The year was 2012. The place was Bowling Green, Ohio. A federal raid had uncovered what the authorities feared were the makings of a massacre. There were 18 firearms, among them two AR–15 assault rifles, an AR–10 assault rifle, and a Remington Model 700 sniper rifle. There was body armor, too, and the authorities counted some 40,000 rounds of ammunition. An extremist had been arrested, and prosecutors suspected that he had been aiming to carry out a wide assortment of killings.

“This defendant, quite simply, was a well-funded, well-armed, and focused one-man army of racial and religious hate,” prosecutors said in a court filing.

The man arrested and charged was Richard Schmidt, a middle-aged owner of a sports-memorabilia business at a mall in town. Prosecutors would later call him a white supremacist. His planned targets, federal authorities said, had been African-Americans and Jews. They’d found a list with the names and addresses of those to be assassinated, including the leaders of NAACP chapters in Michigan and Ohio.

But Schmidt wound up being sentenced to less than six years in prison, after a federal judge said prosecutors had failed to adequately establish that he was a political terrorist, and he is scheduled for release in February 2018. The foiling of what the government worried was a credible plan for mass murder gained little national attention.

For some concerned about America’s vulnerability to terrorism, the very real, mostly forgotten case of Richard Schmidt in Bowling Green, Ohio, deserves an important place in any debate about what is real and what is fake, what gets reported on by the news media and what doesn’t. Those deeply worried about domestic far-right terrorism believe United States authorities, across many administrations, have regularly underplayed the threat, and that the media has repeatedly underreported it. Perhaps we have become trapped in one view of what constitutes the terrorist threat, and as the case of Schmidt shows, that’s a problem.

The notion of a “Bowling Green massacre,” of course, has been in the news recently. Kellyanne Conway, a senior adviser to President Donald Trump, referred to it in justifying the president’s travel ban on people from seven predominantly Muslim countries. Conway had Bowling Green, Kentucky, in mind, but she eventually conceded there had been no massacre there. She meant, she said, to refer to the 2011 case of two Iraqi refugees who had moved to Kentucky and been convicted of trying to aid attacks on American military personnel in Iraq. One was sentenced to 40 years, the other to life in prison.

Her gaffe, accidental or intentional, prompted a mock vigil in New York and a flood of internet memes. The imaginary massacre now even has its own Wikipedia page.

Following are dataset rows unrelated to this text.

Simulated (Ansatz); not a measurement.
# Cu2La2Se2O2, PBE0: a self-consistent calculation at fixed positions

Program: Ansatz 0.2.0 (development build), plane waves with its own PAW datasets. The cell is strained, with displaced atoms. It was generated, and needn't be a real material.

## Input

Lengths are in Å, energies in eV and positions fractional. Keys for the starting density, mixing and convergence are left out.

On Monday, Trump made the provocative, unsubstantiated claim that the American media intentionally failed to cover acts of terrorism around the globe. “It’s gotten to a point where it’s not even being reported,” he said in a speech to military commanders. “And in many cases the very, very dishonest press doesn’t want to report it. They have their reasons, and you understand that.”

At the Southern Poverty Law Center, Ryan Lenz tracks racist and extreme-right terrorists. So far, he said, he’s seen little from the Trump administration to suggest it will make a priority of combating political violence carried out by American racist groups.

“It doesn’t seem at all like they are interested in pursuing extremists inspired by radical right ideologies,” said Lenz, who edits the organization’s HateWatch publication.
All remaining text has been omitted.